Abu Mazen is relying on the honey trap scenario: he assumes that once Hamas tastes the morsels of government, he might exact from it a high price in exchange. The price would be its signature on a declaration of loyalty to the principles of the Palestinian Authority - one law, one government, one army. If they want to, they will enjoy the fruits of government; if they don't want to, no fruits and no enjoyment.
The most widespread Hamas election campaign poster reminds the voting public that "Five years of resistance proved stronger than ten years of negotiations." Nevertheless, numerous poll s show that despite the rise in support for Hamas and the broad consensus in the Palestinian public that it was violence that eventually led to the disengagement plan, most Palestinians still prefer the diplomatic option.
Fatah's campaign posters offer a portrait of Yasser Arafat alongside a picture of Marwan Barghouti waving his handcuffed hands. Abu Mazen is scrupulous about upholding a law that requires the chairman to maintain neutrality throughout the election campaign. He has turned down numerous offers to be photographed in the company of well-known Western public figures. In any case, quite a few candidates on the Fatah list feel that a picture together with Abu Mazen would not help them, and might even hurt.
One aide to Abu Mazen wants to believe that everything will look different after the elections in the territories and before the elections in Israel. He assumes that the results of the elections will illustrate to Israel and the Americans the full implications of replacing the Rabin heritage with the Sharon heritage. It would throw the hot potato of Islamic fundamentalism at the doorstep of Jerusalem and Washington, and place two options before them. One - a letter of resignation, dismantling of the Palestinian Authority, a farewell to Oslo, declaration of an Islamic state in Gaza and a takeover of Nablus by street gangs. In short, "Let me die with the Palestinians!"

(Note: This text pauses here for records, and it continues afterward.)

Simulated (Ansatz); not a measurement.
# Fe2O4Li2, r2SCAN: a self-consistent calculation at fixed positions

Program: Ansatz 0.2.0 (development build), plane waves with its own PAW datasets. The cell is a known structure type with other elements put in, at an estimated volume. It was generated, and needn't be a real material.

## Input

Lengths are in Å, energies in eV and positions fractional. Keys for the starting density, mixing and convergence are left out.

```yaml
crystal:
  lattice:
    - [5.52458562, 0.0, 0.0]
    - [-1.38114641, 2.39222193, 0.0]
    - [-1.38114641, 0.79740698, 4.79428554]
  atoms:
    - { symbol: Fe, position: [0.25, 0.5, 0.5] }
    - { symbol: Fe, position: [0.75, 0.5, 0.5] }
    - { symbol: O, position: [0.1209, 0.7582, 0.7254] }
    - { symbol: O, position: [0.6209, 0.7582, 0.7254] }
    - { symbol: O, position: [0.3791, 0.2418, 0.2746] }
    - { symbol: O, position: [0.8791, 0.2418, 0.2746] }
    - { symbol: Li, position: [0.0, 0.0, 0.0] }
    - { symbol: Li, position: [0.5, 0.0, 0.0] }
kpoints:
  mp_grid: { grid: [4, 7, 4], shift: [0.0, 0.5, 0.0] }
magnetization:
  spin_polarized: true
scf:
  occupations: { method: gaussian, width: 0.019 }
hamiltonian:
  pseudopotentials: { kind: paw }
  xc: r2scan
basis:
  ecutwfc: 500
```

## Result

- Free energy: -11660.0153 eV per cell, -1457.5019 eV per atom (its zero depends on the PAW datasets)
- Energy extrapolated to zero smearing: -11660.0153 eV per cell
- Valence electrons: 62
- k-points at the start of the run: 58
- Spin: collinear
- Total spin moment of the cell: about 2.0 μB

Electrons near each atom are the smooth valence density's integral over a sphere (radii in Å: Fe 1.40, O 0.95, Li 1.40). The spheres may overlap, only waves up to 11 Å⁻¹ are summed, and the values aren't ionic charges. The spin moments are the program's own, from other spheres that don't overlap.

The second option, which is being seriously weighed in the chairman's inner circle, is a package deal: immediate resumption of the diplomatic process (according to one proposal, on the basis of either the Clinton outline or the Geneva Initiative), massive economic and security aid to the Palestinian Authority, wide-ranging governmental reform and disarming of armed non-governmental organizations. In other words, a resurrection of the Oslo process.
Abu Mazen also has the option of declaring a state of emergency the day after the election, invalidating the results of the election and declaring new elections within six months. During this interval, the new government in Israel, and its American ally, would be compelled to choose between the two options.
"We are not talking about a choice between two parties, or even between two approaches," explains this same aide. "Israel would have to decide soon if it prefers a secular government turned to the West and to enlightenment, or a neighbor that looks to the East, and whose reference group is the Islamic states."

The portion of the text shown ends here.